In January 1918, Belsan was transferred to the elite 1st Independent Striking Battalion and fought against the Germans at Bachmac that March, in addition to numerous clashes with the Bolsheviks, including the actions at Kljukvenaja, Krasnojarsk, Niznyj Udinsk, Beli, Kultuk, Irkutsk, near Bajkal Lake, and on the Uralsk and Samara fronts, but most probably won his British M.M. for the critical defence of the Trans-Siberian railway, in which he was twice wounded. Indeed his elite unit, which numbered around 800 men of whom 120 were killed in action, was regularly ordered to where the fighting was heaviest, finally covering the retreat of the Czech forces to Vladivostok, where Belsan and his comrades arrived in April 1920.

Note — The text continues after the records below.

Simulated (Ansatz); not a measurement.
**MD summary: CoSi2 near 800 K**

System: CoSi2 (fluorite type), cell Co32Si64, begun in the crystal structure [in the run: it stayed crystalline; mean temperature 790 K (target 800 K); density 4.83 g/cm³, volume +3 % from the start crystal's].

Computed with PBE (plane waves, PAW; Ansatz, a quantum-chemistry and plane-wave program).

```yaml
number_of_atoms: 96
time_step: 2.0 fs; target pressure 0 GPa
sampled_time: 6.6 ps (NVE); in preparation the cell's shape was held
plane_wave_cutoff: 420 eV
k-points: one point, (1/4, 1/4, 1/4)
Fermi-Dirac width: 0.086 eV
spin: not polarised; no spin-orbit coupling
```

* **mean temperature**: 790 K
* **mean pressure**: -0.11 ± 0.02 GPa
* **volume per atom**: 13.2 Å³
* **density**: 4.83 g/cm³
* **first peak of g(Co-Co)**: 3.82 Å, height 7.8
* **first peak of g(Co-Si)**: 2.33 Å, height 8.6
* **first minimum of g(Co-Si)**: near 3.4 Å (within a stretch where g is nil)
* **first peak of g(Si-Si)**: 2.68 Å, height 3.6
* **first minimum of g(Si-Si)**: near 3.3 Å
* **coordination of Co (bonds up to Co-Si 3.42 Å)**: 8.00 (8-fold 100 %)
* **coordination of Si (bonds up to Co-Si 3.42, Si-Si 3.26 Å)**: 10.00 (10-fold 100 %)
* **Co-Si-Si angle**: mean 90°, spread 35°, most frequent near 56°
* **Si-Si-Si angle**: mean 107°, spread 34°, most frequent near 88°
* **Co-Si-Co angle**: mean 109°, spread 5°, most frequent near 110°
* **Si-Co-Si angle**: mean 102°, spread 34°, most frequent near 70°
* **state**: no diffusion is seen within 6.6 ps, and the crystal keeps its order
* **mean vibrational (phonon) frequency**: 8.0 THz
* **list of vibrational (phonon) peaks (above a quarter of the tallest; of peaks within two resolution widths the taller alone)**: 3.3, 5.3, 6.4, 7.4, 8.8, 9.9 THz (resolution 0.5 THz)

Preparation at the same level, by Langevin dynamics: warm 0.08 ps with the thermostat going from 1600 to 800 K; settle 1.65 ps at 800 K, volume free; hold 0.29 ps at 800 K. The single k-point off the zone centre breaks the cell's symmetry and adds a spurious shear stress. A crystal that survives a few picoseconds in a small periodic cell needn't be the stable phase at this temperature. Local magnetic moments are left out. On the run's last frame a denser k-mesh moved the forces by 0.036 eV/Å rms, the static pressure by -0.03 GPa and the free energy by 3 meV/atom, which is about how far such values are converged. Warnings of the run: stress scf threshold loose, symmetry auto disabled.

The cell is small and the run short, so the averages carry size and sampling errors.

He remained in the Army for another two years, latterly as part of the 6th Border Battalion (a.k.a. the “Siberian Strikers”) in Domazlice, from which he took his discharge to take up employment as an Inspector of Price Control at the Land Government Office in Dejvice, Prague. And it was here, in the final days of the last War, that he won his prestigious Czech Bravery Medal for gallantly manning the barricades in the uprising of May 1945.
Sold with two of the recipient’s original Czech Legion identity cards (”Clenska Legitimace”), one with a portrait photograph and assorted stamps, and the other with front cover number ‘No. 7529’; and around a dozen Great War period photographs, including a fine portrait in uniform wearing some of his Honours & Awards, this with his handwritten dedication to a niece or nephew on the occasion of his 50th birthday.